If you’re reading this you probably know all about him. Teenage Box Top. Cult hero in coulda been shoulda been Big Star. Producer of The Cramps. Friend and collaborator with fellow enthusiasts/obsessives Teenage Fanclub. All round nice guy, he wrote and recorded some of the best pop songs you’ll hear. Seek out #1 Record or Radio City or 3rd/Sister Lovers for proof. Sometimes bleak, often uplifting, always soulful. But you knew that already. Given our track record for celebrating the artist in death rather than life, Alex Chilton may yet become somewhat ironically a Big Star.

I’m glad I caught Big Star live. Just the once, when they first played Glasgow as part of their initial reunion tour. I stood on the balcony of the QM Union looking down onto the stage where Chilton led his band through non-hit after non-hit after non-hit. The crowd knew every word. So too did Ken Stringfellow and Jon Auer of The Posies, similarly Teenage Fanclub-like in their obsessiveness about Big Star, and on-stage playing out their own version of Jim’ll Fix It on bass and guitar. Chilton himself played a mean guitar that night. And I mean mean in the economic sense. No frills, no pedals. Just him, a nice warm valve amp and a couple of vintage guitars. What a sound! Often overlooked in the scheme of things, Chilton was a fantastic guitar player – proof? – His version of My Baby Just Cares For Me is still up for grabs via this post.
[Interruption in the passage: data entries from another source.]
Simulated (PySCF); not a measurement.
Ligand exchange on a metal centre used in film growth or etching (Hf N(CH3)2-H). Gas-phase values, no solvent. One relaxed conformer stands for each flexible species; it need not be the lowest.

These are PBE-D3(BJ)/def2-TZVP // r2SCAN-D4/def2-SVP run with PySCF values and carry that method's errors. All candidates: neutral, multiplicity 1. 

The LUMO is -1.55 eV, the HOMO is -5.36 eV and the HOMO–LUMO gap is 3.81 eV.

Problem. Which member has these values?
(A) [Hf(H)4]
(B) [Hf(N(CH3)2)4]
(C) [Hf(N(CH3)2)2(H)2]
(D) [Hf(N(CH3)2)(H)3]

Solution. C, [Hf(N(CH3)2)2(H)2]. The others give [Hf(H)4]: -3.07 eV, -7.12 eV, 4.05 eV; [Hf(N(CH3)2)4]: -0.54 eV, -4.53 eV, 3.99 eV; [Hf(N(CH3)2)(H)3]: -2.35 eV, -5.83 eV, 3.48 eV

He could play anything. Anything. Rock. Pop. Stax-inflected southern soul. Doo-wop. Jazz. E-nee-thing. He was a player’s player. A dude. And he once, sorry twice, played the 13th Note in Glasgow with Teenage Fanclub as his backing band. Naturally I found out about this the day after the second show. It was a Tuesday morning and a colleague from work casually mentioned it on the phone. Pre internet days, I’m afraid. Pissed off? You better believe it. Especially as the bootleg sounds amazing. Here‘s the entire show. No artwork. No tracklisting (I’m far too lazy/far too busy to type it out). First track is a rockin’ September Gurls. There’s covers of T-Rex, 60s pop standards and, yep, Stax-inflected southern soul. Get it and remember him this way.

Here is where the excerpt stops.